Jerusalem Deputy Mayor Arieh King outside the Jerusalem headquarters of the United Nations Relief and Works Agency as an Israeli ban on the agency took effect on Jan. 30, 2025. Photo by Elad Zagman/TPS-IL

In Jerusalem, where the UNRWA’s headquarters are located, Deputy Mayor Arieh King told The Press Service of Israel that the municipality would take over the agency’s services, primarily health care and education.

“From today, the freedom of activity and freedom of movement and freedom of doing and thinking like they have a special right, that was what the UNRWA employees had until today, from today it’s finished,” he told TPS-IL.

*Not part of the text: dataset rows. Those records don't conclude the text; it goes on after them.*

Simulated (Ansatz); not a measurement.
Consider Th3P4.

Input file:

“For years I tried to convince people how dangerous UNRWA [curriculum] is by brainwashing a generation of young Arab citizens and residents of Jerusalem,” he said. “The families, the children of these schools have already received a message from the government that they have a choice where to put their children to study. And they will be accepted to be part of the school that they would choose in their neighborhood.”

King said around 900 children attended six UNRWA kindergartens and schools within Jerusalem.

The agency had offices in the western Jerusalem neighbourhood of Maalot Dafna and the eastern Jerusalem neighbourhood of Kafr Aqab. King previously told TPS-IL that UNRWA undermined Israeli sovereignty over the capital.

UNRWA has been under fire for months with Israeli officials demanding the agency be stripped of its authority in Gaza and defunded amid revelations that members of the agency’s staff participated in Hamas’s October 7 attacks.

Palestinian refugees are the only refugee population with its own dedicated UN agency. The rest of the world’s refugees fall under the mandate of the UN High Commissioner for Refugees.

Legislation passed by the Knesset stripped UNRWA’s diplomatic immunity, prohibited it from operating in Israeli sovereign territory, and barred Israeli officials from cooperating with the agency. Without work permits for foreign staff or coordination of passage at checkpoints, the agency will not be able to function in Judea, Samaria or the Gaza Strip. Israel withdrew its diplomatic recognition of UNRWA in November.

In early January, UN Watch, a Geneva-based watchdog organization, accused UNRWA of having an “unholy alliance” with Hamas and Palestinian Islamic Jihad. Its 55-page report accused Philippe Lazzarini, UNRWA’s Commissioner-General, and his colleagues of enabling infiltration by Hamas and other terror groups.

According to the report, over 10% of UNRWA’s senior educators in Gaza are members of Hamas or Palestinian Islamic Jihad. Israeli authorities have also alleged that hundreds of UNRWA’s 13,000 Gazan employees, including teachers, are active members of Hamas. It also found that the terror groups influenced UNRWA policies, indoctrinated Palestinian children through agency schools, and established military infrastructure near UNRWA’s Gaza facilities.

More than 100 survivors of Hamas’s October 7 attacks filed a $1 billion lawsuit against UNRWA in June, accusing the agency of “aiding and abetting” the terror group. According to the suit, the lead plaintiff, 84-year-old Ditza Heiman of Kibbutz Nir Oz, was held captive for seven weeks in the home of a Palestinian man who said he was a UNRWA teacher at a boy’s school. The suit also alleges that UNRWA enacted an employee payment scheme to benefit Hamas in violation of UN protocols.

Israel’s largest bank froze UNRWA’s account in February over suspicious financial transfers that the agency failed to adequately explain. That same month, Israeli forces discovered a Hamas complex located directly under the UNRWA’s Gaza City headquarters and connected directly to the agency’s electricity system. The facility included numerous computer servers belonging to the terror group.

At least 1,200 people were killed, and 252 Israelis and foreigners were taken hostage in Hamas’s attacks on Israeli communities near the Gaza border on October 7.